Well, that’s just not true. And it shows a complete lack of knowledge of cinema history.

In the classic era, remakes were extremely common. Silent films were remade for sound, pre-code films were remade after enforcement. And sometimes a director, producer or actor just liked the story so much they wanted to make is again.

If anything, remakes may have been even more frequent in the classic era than they are now. And some of the best movies ever made are remakes. His Girl Friday is a remake of The Front Page. The Maltese Falcon is a remake of Dangerous Female (this also received an earlier remake with the bizarre Satan Met a Lady.) It could be argued that these aren’t exactly remakes. The Front Page is a play and The Maltese Falcon is a book. But do you really think that these films would have had a second (or third) go so soon after the original was made if the originals were excellent films?

Part of the reason The Maltese Falcon and His Girl Friday work so well as remakes is because they take the opportunity to try something different. The Maltese Falcon couldn’t get away with the pre-code sexuality of the original film, so John Huston created a unique, dark atmosphere, and pretty much kicked off the noir movement. His Girl Friday switched the gender of one of the main characters and turned the story into a romance. Both His Girl Friday and The Maltese Falcon are considered better than their predecessors.

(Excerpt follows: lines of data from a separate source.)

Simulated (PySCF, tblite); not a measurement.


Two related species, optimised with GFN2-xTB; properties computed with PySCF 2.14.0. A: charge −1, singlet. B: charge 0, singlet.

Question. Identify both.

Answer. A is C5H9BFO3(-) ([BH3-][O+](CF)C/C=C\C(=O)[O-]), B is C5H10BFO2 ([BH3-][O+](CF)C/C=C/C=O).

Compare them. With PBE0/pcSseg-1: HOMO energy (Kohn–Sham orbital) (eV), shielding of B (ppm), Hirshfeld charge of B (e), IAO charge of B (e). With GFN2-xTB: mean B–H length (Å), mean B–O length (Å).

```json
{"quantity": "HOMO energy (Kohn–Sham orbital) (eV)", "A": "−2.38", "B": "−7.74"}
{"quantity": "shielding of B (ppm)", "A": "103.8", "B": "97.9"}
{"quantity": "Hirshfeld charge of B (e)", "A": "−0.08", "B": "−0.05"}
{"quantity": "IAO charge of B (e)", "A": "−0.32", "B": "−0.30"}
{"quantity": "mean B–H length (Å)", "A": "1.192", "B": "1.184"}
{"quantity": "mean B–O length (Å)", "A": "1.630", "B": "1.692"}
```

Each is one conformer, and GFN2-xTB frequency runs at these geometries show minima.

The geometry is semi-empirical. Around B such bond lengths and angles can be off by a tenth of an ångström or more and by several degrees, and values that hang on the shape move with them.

And just because a remake may not be as great as the original doesn’t mean it’s automatically a bad movie. There are several remakes from the classic era that are very good movies, even if they aren’t as good as the original. Silk Stockings is a musical remake of Ninotchka. Weekend at the Waldorf is a comedic remake of Grand Hotel. Daddy Long Legs is a musical remake of the silent film of the same title. The Children’s Hour is a remake of William Wyler’s These Three.

These films are good because, like with the two films discussed earlier, they take the material and put an original and unique spin on them. There are remakes seem to be pointless because no attempt is made to try something new. The Jennifer Jones remakes, A Farewell to Arms and The Barretts of Wimpole Street are perfect examples. The only significant change to these is the addition of color. And as for The Barretts of Wimpole Street, director Sidney Franklin, who also directed the original, used the exact same shooting script, word for word. Both of these films end up being completely dull and uninteresting, especially since the original films are among the finest films of the 1930s.

Of course, not every remake that adds something unique to the material is good. I suppose it’s a matter of looking at the material and attempting to see if that ‘something’ fits. Two musical remakes, The Opposite Sex and Smilin’ Through suffer from this problem. Smilin’ Through, a remake of the 1932 film, feels awkward and bizarre with musical numbers. Borzage directs the non-musical parts of the story well, but then a musical number pops in and it simply doesn’t feel like it fits in the movie. The Opposite Sex, a remake of The Women, is just a wretched movie all around. The musical aspect, while terrible, the least of the problems, which starts with a horrible cast, and goes right down to the addition of men to the film.

There are movies from the classic era that would benefit from a remake now. Specifically Lady In the Lake. It was the first film directed by Robert Montgomery, and he really showed both his skill as a director and his incredible creativity and skill with a camera by shooting the entire film in first person. While Montgomery’s film is both a fascinating film experiment and and just an amazing film all around, the story could certainly use a remake to film it in a  more traditions, third person stle.

So, after all that, are there any classic films you guys think would benefit from a remake today?